A half-century ago, Civil War author and native Michigander Bruce Catton delivered the eleventh annual Lewis Cass lecture, when he received an honorary doctorate of humanities from Wayne State University in Detroit. His remarks were entitled Michigan’s Past and the Nation’s Future. As was typical with Catton, the speech was thoughtful and poetic. It concluded with this glimpse of the road ahead:
It is here we need the kind of courage which a study of our own past can give us. We need boldness and we need imagination—the boldness that finds materials for victory in the moment when the battle seems lost; the imagination that can look beyond the present crisis to the world that is waiting for us to enter it. We are not fighting a rear-guard action, after all. Our heritage contains the vision, the faith and the courage by which this dangerous path can be turned into an avenue toward the future. Man is still God’s instrument on earth; his dreams are still things that can survive him and become real.
Michigan continues its wandering journey on that path. Its past—including the last dispiriting decade—is prelude to a future that still depends for success, as it did in 1959, on imagination, boldness, faith and courage.
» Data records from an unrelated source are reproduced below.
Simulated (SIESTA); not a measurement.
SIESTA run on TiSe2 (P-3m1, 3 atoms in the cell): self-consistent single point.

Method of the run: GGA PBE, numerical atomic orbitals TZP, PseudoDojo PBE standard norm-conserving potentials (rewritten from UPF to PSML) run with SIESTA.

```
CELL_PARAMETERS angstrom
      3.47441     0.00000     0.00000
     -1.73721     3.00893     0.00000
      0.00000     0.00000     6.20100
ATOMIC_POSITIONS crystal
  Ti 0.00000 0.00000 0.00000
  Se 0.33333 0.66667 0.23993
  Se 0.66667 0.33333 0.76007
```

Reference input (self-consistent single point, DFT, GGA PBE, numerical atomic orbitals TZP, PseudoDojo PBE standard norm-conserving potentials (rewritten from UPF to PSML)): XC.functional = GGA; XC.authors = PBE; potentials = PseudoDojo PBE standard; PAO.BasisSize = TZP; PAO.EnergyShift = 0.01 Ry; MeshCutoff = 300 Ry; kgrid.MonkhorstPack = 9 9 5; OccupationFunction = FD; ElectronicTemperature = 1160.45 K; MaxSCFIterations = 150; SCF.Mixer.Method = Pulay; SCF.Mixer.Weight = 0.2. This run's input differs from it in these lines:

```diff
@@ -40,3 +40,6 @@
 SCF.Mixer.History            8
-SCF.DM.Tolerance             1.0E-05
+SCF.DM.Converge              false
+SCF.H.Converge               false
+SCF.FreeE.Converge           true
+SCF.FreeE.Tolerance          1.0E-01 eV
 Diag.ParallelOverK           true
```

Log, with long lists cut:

The Civil War generation of Michiganders—black, white and red, men, women and children—helped save the nation during its greatest crisis. Providing stalwart leadership, critical manpower, abundant materiel and political support for the Union cause, Michigan was a true blue state. Its people became extraordinary instruments of ultimate victory, yielding the promise of a new birth of freedom that today continues to be fulfilled. Even its own citizens have too often overlooked Michigan’s inestimable contributions during the War era. Current and future generations can take confidence and inspiration from the role Michigan played during the ordeal; beyond its lakes and borders, others may find lessons from the Great Lake State helpful in their own crisis.
We can still be extraordinary instruments.